Food Fair Stores, Inc. v. Hevey, 173

Decision Date26 May 1975
Docket NumberNo. 173,173
Citation275 Md. 50,338 A.2d 43
PartiesFOOD FAIR STORES, INC. v. Edmund J. HEVEY et al.
CourtMaryland Court of Appeals

Marvin I. Singer, Baltimore (Sullivan, Wiesand & Singer, Baltimore, on the brief), for appellant.

Arthur V. Butler, Wheaton (J. Patrick Coyne, Jr., Wheaton, and Lawrence F. Weslock, Hillcrest Heights, on the brief), for appellees.

Argued before SINGLEY, DIGGES, LEVINE, ELDRIDGE and O'DONNELL, JJ.

LEVINE, Judge.

This appeal is from an award of punitive damages in the total sum of $100,000 recovered jointly by appellees, Edmund J. Hevey and Gordon L. Malone (the employees), at the conclusion of a jury trial in the Circuit Court for Calvert County. In addition, the employees were awarded separate judgments for compensatory damages in consequence of verdicts directed by the trial judge (Bowen, J.). Appellant (Food Fair) does not contest those judgments.

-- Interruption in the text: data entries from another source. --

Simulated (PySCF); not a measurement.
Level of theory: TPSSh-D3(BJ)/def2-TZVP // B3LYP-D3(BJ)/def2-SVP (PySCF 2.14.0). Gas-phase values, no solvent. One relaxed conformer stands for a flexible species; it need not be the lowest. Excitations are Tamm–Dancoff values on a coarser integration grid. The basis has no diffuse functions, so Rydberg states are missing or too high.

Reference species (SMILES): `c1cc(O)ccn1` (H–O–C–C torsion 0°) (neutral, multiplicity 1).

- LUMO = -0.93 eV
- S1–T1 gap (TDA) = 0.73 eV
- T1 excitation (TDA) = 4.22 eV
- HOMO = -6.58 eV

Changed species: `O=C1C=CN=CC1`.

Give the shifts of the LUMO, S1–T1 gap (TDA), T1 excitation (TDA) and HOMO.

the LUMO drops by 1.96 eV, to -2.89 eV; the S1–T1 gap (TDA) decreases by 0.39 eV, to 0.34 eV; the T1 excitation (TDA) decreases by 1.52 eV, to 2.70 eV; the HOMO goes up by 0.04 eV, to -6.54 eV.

These proceedings arose from an action brought by appellees against Food Fair for wrongful conversion of moneys allegedly due them under that company's 'Incentive Bonus and Retirement Plan' (the Plan). In February and April of 1970, the employees voluntarily terminated their employment and commenced to work for two other companies whom Food Fair regarded as competitors. For that reason, Food Fair denied the employees their benefits pursuant to Section 7.1 of the Plan, and caused their accrued interests therein to be redistributed among the remaining participants. 1 The employees were notified of this action by letters from Food Fair dated May 28, 1970. 2

In Food Fair Stores v. Greeley, 264 Md. 105, 285 A.2d 632, 54 A.L.R.3d 177 (1972), decided January 12, 1972, we held under circumstances identical to those here that the anti-competition clause of Section 7.1 of the Plan was an unreasonable restraint upon the right to earn a livelihood, and that the refusal of Food Fair to pay benefits to Greeley under the Plan constituted a conversion. Following that decision, the employees filed this action on December 28, 1972. At the conclusion of all the evidence at the trial, as we have already noted, the court directed verdicts in favor of both employees on their claims for compensatory damages upon the authority of Food Fair Stores v. Greeley, supra. 3 The compensatory damage awards included the amounts found to have been wrongfully withheld from the employees and interest thereon accruing from the date of the conversion in May 1970.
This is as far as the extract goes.